Prominent leaders including Michael E. Mann, Aradhna Tripati, Thomas E. Lovejoy, John D. Leshy, and Deborah A. Sivas urged Biden to revoke the rules to make good on his executive order pledge for the government to “deploy the full capacity of its agencies to combat the climate crisis.”
“Ignoring greenhouse gases leaves the government blindfolded in its effort to protect threatened species,” said signatory Dr. Stuart Pimm, a conservation scientist at Duke University. “If he’s serious about protecting wildlife threatened by the climate crisis, from the Pacific walrus to unique birds of the Florida Everglades, President Biden has to revoke these damaging rules.”
The policies at issue include the “Bernhardt Memorandum” restricting the consideration of greenhouse emissions under the Endangered Species Act, issued by the George W. Bush administration, and regulations issued by the Trump administration in 2019 to enshrine the harmful and illegal approach.

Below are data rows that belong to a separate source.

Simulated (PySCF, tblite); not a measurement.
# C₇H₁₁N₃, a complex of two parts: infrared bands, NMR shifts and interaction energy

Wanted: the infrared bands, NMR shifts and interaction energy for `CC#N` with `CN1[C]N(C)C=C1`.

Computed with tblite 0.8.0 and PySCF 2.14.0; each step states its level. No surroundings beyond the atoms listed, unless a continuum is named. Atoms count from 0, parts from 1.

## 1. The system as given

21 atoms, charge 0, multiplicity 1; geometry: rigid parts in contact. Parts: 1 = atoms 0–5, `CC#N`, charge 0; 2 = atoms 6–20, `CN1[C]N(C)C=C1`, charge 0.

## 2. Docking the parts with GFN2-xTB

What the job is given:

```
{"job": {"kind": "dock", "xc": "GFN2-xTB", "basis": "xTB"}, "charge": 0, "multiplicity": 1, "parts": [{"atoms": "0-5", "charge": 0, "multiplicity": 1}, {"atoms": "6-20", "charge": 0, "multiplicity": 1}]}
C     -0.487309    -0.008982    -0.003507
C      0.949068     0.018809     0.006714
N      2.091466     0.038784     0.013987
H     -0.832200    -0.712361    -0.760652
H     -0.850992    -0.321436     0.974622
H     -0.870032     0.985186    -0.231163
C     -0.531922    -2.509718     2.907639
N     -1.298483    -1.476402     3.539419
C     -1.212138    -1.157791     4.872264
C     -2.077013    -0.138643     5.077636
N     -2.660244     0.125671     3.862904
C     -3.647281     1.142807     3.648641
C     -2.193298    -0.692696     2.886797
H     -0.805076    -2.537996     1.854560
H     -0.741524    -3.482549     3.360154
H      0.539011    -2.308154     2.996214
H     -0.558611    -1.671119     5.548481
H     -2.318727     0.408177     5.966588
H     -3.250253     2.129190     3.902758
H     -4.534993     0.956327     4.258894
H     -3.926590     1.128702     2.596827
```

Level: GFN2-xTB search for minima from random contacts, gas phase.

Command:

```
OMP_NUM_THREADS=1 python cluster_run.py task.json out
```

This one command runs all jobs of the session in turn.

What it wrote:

Agencies have relied on the policies to ignore the effects of greenhouse gases and climate change when deciding whether to protect species by listing them as endangered or threatened under the Endangered Species Act, and when deciding whether their agency actions may harm listed species, as required by the law.
The Center’s climate science director, Dr. Shaye Wolf, pointed to the polar bear as an example of how the rules have weakened climate action.
“If not for these policies, the polar bear would have greater protection under the Endangered Species Act and agencies would have another mechanism to consider and reduce carbon emissions,” Wolf said. “Greenhouse gases are no different from mercury, pesticides or anything else that accumulates in the land, air or water and harms species. It’s simply ridiculous not to take them into account.”
While the Act bars any federal agency from “jeopardizing the continued existence” of any listed species or “adversely modifying” designated “critical habitat,” agencies have routinely ignored these requirements.
Under the Trump administration, for example, the Environmental Protection Agency and Department of Transportation admitted that rolling back the Obama administration clean car standards would lead to nearly 1 billion metric tons of additional greenhouse gas pollution through the end of the decade. Yet, they refused to examine the effect of that pollution on polar bears and other listed species.
“Given the evidence showing that climate change harms endangered and threatened species — and definitely hastens their demise — these policies are directly contrary to the purposes of the Endangered Species Act,” said Elizabeth MeLampy ’21, the Harvard Law student who took the lead in drafting the request. “As a law student preparing to practice animal and environmental law during the Earth’s sixth mass extinction, I’m counting on President Biden to use every tool to make sure our coral reefs, our songbirds, and all the other glorious creatures living on Earth are still around for the next generation.”